Anthony Bogues, of Brown University, uses the Valentin-Yves Mudimbe-edited collection Africa and the Disciplines (1993) to enter into the conversation. He quotes twice from contributing author Steven Feierman. The first: “What was once thought to be universal was in fact very partial and selective”; the second: “History can no longer be written as a single, clear line narrated by the spread of civilisation from an historic heartland to Africa and other parts of the world”. He calls for a deepening of conceptions, categories, forms, languages, archives; representation. Bogues tells an interesting story of his encounter with a recent Guardian article on artist Meschac Gaba. It proclaims that “African art is no longer ethnographic, it is now modern”, and Bogues reflects on the use of “African” as an adjective or descriptor, as in “African modernism”, and how this formulation simply inserts Africa into an old European teleology, whereby African culture is a belated historical phenomenon, converging with forms of representation already mastered and superannuated in the annals of European history.

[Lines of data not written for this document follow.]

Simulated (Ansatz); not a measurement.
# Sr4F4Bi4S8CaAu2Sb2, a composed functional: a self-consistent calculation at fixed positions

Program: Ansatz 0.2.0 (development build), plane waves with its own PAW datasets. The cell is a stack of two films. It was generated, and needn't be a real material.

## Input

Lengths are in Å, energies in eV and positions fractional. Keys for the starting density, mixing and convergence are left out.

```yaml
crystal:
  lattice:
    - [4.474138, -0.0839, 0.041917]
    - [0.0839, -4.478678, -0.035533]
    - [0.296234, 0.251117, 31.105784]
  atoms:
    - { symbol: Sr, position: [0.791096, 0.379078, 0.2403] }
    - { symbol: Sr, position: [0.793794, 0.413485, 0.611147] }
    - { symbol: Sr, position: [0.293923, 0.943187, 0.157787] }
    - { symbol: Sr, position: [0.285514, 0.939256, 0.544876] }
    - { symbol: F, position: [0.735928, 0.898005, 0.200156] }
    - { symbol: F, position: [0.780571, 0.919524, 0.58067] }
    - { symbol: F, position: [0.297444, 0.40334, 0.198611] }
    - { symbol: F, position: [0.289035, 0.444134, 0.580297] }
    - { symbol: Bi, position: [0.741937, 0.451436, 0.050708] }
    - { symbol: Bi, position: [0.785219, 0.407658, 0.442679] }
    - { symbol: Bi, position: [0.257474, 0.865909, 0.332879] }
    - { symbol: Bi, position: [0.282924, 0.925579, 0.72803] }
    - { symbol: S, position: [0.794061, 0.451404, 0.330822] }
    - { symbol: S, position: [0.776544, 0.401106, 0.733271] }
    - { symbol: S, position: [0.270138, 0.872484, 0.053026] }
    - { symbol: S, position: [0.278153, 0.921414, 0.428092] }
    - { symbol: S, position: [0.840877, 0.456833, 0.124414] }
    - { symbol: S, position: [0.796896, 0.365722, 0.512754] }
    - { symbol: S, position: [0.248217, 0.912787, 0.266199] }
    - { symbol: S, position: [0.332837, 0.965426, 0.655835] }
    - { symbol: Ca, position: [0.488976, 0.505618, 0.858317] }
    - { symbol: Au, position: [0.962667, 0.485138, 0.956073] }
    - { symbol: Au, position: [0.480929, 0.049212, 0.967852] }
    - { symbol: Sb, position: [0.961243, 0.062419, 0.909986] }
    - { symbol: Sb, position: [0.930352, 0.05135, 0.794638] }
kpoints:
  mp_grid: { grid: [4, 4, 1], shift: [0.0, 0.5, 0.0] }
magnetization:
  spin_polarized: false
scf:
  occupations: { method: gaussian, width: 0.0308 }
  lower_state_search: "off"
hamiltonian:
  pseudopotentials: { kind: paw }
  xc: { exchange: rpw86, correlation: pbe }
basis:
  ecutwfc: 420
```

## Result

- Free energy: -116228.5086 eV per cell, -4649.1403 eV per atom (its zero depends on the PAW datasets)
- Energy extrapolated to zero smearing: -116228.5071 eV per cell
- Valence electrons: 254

In concluding his presentation, Bogues offers up a few ideas for discussion. He says that “the genealogy of African thought and practice in the 20th century poses fundamental questions” about life and lived experience. The questions centrifuge around two further categories: that of freedom, and the ontology of the human. Of the former, he suggests a distinction between emancipation (narrower, political sense of being released from dependency) and freedom (a broader conception which must reckon with the political rationalities of colonialism, and the coloniality of power/knowledge, obscured and occluded and lurking among the split veins of our very reasoning). Of the latter, he says that “neoliberalism wants to capture desire and imagination” and that in the process, it claims to describe existent humans, whilst actually auguring “the construction of a different species” according to its own perverse logic. Neoliberalism and its related intellectual enterprises are, in fact, a “project for totality” – it becomes, then, the urgent counter-discursive reply to resist our totalisation by these foreign instruments of static ontologisation, self-reflexively searching to transcend the horizons in which Africa has been captured, reified and subjected by coloniality.